April 20, 2024

The Bay Citizen: Amazon Spends Millions to Fight Internet Sales Tax

More than nine months before a proposed June 2012 referendum asking that California’s new Internet sales tax law be overturned, Amazon, the Seattle-based online retailer, has already spent $5.25 million, state records show, more than any company has spent in California this far from a vote in at least a decade.

“The initiative and referendum process have been hijacked,” said Loni Hancock, a state senator from Berkeley, who wrote the law Amazon is trying to overturn and who is now pushing legislation that could block Amazon’s referendum effort.

Even by California’s expensive campaign standards, the company’s early contributions are causing observers to take note.

For example, the company’s $5.25 million investment dwarfs the $1.5 million that Pacific Gas and Electric spent nine months ahead of the vote on Proposition 16, a June 2010 initiative that would have made it more difficult for local governments to get into the electricity business.

P.G. E. ultimately spent $46 million on that campaign. Political observers say that by spending more, earlier, Amazon is showing potential opponents that its ultimate campaign spending could soar even higher.

“These types of sums can send a very strong discouraging signal to potential opponents,” said Dan Schnur, a veteran Republican political strategist who is now director of the Jesse M. Unruh Institute of Politics at the University of Southern California.

While Wal-Mart and other deep-pocketed retailers have lined up in favor of the tax law, they may decide to forgo financing the opposition to Amazon’s referendum if they feel it faces long odds, Mr. Schnur said.

Early polling has suggested that a vote would be close. A Los Angeles Times-University of Southern California poll released last month found 46 percent of voters favoring an online sales tax, with 49 percent opposed.
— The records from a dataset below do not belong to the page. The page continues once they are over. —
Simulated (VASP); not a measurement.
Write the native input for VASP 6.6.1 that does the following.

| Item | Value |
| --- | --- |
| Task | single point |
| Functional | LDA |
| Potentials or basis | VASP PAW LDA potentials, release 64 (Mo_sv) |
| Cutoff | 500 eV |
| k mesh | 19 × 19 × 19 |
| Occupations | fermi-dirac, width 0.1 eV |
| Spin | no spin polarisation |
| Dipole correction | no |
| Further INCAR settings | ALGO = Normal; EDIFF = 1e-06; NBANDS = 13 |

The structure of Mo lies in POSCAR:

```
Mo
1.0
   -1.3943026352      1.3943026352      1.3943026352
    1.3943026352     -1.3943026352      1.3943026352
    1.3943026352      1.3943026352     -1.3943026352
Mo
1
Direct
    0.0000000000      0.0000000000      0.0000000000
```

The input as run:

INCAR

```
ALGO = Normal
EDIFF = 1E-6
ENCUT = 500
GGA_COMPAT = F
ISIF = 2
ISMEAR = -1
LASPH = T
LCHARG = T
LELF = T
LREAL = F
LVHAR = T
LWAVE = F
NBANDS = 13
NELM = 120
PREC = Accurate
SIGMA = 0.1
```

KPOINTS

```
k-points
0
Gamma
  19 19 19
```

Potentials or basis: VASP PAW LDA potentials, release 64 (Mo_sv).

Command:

Ned Wigglesworth, a political consultant coordinating the Amazon-financed More Jobs Not Taxes campaign, said he did not see “any significance” in the company’s historic giving and dismissed the notion that Wal-Mart could be scared away by $5 million in campaign contributions.

Neither Amazon nor Wal-Mart representatives responded to calls and e-mails seeking comment.

Meanwhile, in Sacramento, Ms. Hancock has begun a quixotic quest to keep California voters from weighing in on whether online retailers should be required to collect sales tax. On Thursday, she pushed a new bill through a legislative committee that election law experts said could prevent Amazon from putting a referendum on tax collection before the voters.

According to the state Department of Finance, the state will lose $200 million it has already counted toward balancing the state budget if the online sales tax is not collected.

“That means a lot of teachers that aren’t in classrooms and police that aren’t on the streets,” Ms. Hancock said.

She says that her new bill is an “urgency statute,” which, under the state constitution, is not subject to voter referendum.

According to the California Constitution, such laws must be passed by two-thirds majorities of both houses of the State Legislature, and must be “necessary for immediate preservation of the public peace, health or safety.”

Mr. Wigglesworth refused to comment on efforts in Sacramento to render his campaign moot.